Residential parking permits may soon become a reality on certain Manhattan streets -- and New Yorkers, as with most things, have mixed feelings about it.
City Council members Mark Levine, Helen Rosenthal, Keith Powers and Diana Ayala, as well as co-chairs of the Manhattan Delegation, introduced the bill Wednesday.
The proposed legislation would require the city’s Department of Transportation to create a residential parking permit system for Northern Manhattan, including all areas north of 60th street through Inwood bounded by the intersection of Spuyten Duyvill Creek and Harlem River.
According to officials, neighborhoods in the northern half of Manhattan face issues related to crowding and congestion due to commuters leaving their cars on local streets in order to travel by subway increasingly face the crowding — a problem, they say, would be severely exacerbated should congestion pricing ever be implemented.
The bill addresses this problem by requiring the DOT to designate specific areas and neighborhoods with a residential parking permit system and to determine the days and times when permit requirements would be in effect.

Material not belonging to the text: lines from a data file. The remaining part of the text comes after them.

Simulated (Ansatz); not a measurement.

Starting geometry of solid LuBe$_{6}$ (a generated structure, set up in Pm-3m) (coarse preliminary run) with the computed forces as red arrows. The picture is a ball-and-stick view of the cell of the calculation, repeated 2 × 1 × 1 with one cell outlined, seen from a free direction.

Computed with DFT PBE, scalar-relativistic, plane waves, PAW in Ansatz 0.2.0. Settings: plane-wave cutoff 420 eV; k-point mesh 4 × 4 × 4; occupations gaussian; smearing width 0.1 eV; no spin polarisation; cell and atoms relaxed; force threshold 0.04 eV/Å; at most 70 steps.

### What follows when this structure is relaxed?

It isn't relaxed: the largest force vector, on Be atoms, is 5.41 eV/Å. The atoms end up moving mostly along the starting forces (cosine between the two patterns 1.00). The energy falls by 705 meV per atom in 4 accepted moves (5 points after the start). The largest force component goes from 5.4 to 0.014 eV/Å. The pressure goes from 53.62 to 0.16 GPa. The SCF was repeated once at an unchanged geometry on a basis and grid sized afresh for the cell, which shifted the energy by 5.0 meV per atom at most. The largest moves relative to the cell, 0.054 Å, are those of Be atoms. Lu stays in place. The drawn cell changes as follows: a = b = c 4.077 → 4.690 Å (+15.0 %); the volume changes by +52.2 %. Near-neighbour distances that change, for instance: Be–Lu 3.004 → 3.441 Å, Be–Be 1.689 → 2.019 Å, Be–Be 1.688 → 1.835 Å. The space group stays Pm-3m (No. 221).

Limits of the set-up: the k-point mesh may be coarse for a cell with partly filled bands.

“Traffic congestion is an ongoing economic, health and safety crisis, and the city must begin to equitably tackle this street congestion using the most powerful tool they have at their disposal: authority over the more than 6,000 miles of streets across the city,” said Paul Steely White, Executive Director of Transportation Alternatives, said in a statement. Transportation Alternatives is a group that advocates for better bicycling, walking and public transit for all New Yorkers.
The program is designed to give local residents priority for on-street parking in residential areas and to discourage park-and-ride commuters. New York is one of the only major cities in America that does not have some version of a residential parking permit system, according to city officials.
“For too long suburban commuters have taken advantage of free street parking in Northern Manhattan and crowded out the people who actually live in our neighborhoods,” Council Member Mark Levine said in a statement, adding that, “We can’t afford to continue as one of the only big cities in America that doesn’t have a residential parking permit system--this policy is long overdue,”
Under the proposed law, DOT would be able to reserve up to 80 percent of parking spaces on designated residential blocks for people who live in that specific neighborhood, leaving the remaining spots for non-residents.
“Residential permit parking is a great step toward a more sensible street policy,” Council Member Helen Rosenthal, who represents the Upper West Side, said.
The residential parking permit system would not be implemented on streets zoned for commercial or retail use.